Defining analyzer or any index.* properties in elasticsearch.yml is deprecated and will not work in Elasticsearch 5 (next version after 2.3).
We should move away from using this approach and instead incorporate the Analyzer definition during the create index phase.
Here is the API for it https://www.elastic.co/guide/en/elasticsearch/reference/2.3/indices-update-settings.html#update-settings-analysis
This will work for all the analyzer def based on reasonable default implementations of Lucene / Elasticsearch. Each tokenizer and filter and char set can be given a name.
One can also pass a fully qualified class name instead of the short name (to be verified)
What about custom implementations of Tokenizer / Filter. The natural way in Elasticsearch is to write and deploy a plugin which contains a small implementation enlisting the tokenizers or filter by name and the actual implementations in a Jar. The main gotcha is that implementation classes must implement Elasticsearch interfaces.

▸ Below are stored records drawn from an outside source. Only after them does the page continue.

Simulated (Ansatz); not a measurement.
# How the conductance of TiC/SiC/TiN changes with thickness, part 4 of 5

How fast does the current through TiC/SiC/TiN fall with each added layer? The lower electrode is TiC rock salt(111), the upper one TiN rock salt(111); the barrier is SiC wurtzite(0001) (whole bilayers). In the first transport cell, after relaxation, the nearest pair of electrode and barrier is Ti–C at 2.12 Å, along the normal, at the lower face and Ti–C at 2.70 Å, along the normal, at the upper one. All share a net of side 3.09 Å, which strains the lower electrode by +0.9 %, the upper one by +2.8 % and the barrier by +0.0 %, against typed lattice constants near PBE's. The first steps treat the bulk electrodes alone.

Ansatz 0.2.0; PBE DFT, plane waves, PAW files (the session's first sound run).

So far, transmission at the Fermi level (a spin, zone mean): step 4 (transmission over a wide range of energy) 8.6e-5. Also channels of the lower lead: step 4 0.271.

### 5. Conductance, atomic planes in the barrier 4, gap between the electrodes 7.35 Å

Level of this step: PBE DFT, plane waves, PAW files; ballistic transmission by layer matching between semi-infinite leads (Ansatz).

How far should we help users deploy their custom analyzer implementations :
build the plugin distro?
check the presence of the named analyzers or components (which ES API)?
change Analyzerdef to adopt a string based name solution like Elasticsearch?
Continuing the discussion from (which is a duplicate): this issue will be addressed in 5.6.0-CR1 only if we have enough time. It's a low-priority issue for now.